Brooks Koepka fended off Viktor Hovland and Scottie Scheffler to win his fifth major championship on Sunday afternoon at Oak Hill

There have been plenty of reasons to doubt Brooks Koepka in recent months and years. He has been injured, repeatedly. He left for LIV Golf and hasn’t played much outside of the new controversial circuit. He blew a shot at a green jacket last month, too.

On Sunday, Koepka put all of that to bed.

Koepka fended off Viktor Hovland and now top-ranked Scottie Scheffler at Oak Hill Country Club in Rochester, New York, to win his third PGA Championship. It marked his fifth major title in seven years, which matched legends like Seve Ballesteros and Byron Nelson, and brought him a win from tying Phil Mickelson.

“It feels damn good. Yeah, this one is definitely special,” Koepka said. “I think this one is probably the most meaningful of them all with everything that's gone on, all the crazy stuff over the last few years.”

In the immediate aftermath of leaving for LIV Golf last June, Koepka struggled to keep up. He missed the cut at the Masters and British Open last year, and finished in 55th at the PGA Championship and U.S. Open.
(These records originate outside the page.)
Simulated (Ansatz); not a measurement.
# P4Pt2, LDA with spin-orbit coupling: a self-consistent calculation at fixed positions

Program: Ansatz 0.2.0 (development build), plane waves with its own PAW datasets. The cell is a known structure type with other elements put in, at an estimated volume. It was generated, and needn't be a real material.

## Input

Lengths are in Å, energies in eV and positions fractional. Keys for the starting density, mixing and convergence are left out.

That also came just after a stretch where Koepka kept injuring his knee and even came close to considering retirement, something shown in great detail in “Full Swing” on Netflix earlier this year.

“I just think, I guess, [it] validates it for myself,” Koepka said of Sunday's victory. “I guess maybe if anybody doubted it from Augusta or whatever, any doubts anybody on TV might have or whatever, I'm back. I'm here.”

The win is undoubtedly impressive. Winning a major is no easy feat. But this win should have been Koekpa’s second in as many months. He entered the final round at Augusta National with a two-shot lead over Jon Rahm, and seemed poised to win his first Masters.

But Koepka stumbled late, ended up going 3-over in the round and losing by four strokes.

“I definitely wouldn't have, I don't think, won today if that didn't happen, right?” Koepka said. “Definitely take it and keep using it going forward for each event, each major, any time I'm in contention, but I'm not going to share. I can't give away all the secrets.”

Whatever he tweaked, it worked.

Koepka wasted very little time Sunday. He made three birdies in his first four holes, and then made four more on the back side to offset as many bogeys while keeping Hovland at an arm’s length as Scheffler's run came too late.

In fairness to Koepka, he's had success at LIV Golf recently. He won twice there and sits second in the overall player points rankings headed into next week’s tournament in Washington, D.C. But that’s about the only place that Koepka can play now, and it’s hard to find on TV. Just look at Dustin Johnson’s playoff win last week in Oklahoma that most couldn’t watch. It’s hard to judge how that game will translate over to the major championships, too.

And after all, Koepka is the first LIV Golf member to win a major since the league’s inception — though he’s not too focused on that bit.

“I definitely think it helps LIV, but I'm more interested in my own self right now, to be honest with you,” he said.

Sunday’s win should eliminate any questions about whether Koepka, and even other big names on the Saudi Arabian-backed circuit, can still hold their own as that league develops. We’re halfway through the major championship calendar now, and Koepka has a trophy and a runner-up finish to his name.

After looking back on the past several months, it made the moment walking up from the 18th green Sunday that much more special.

“I think it was definitely what I accomplished [that made me so emotional],” he said. “Pardon my language, but it’s all the f***ing s**t I had to go through. No one knows. No one knows, I think, all the pain. There’s a lot of times where I just couldn’t even bend my knee. Yeah, it felt good. It felt really good.”

With the U.S. Open right around the corner next month in Los Angeles, and the way he has been playing on golf’s biggest stages, there’s no reason to doubt Koepka will be in the conversation again. A sixth major, at the very least, is coming soon.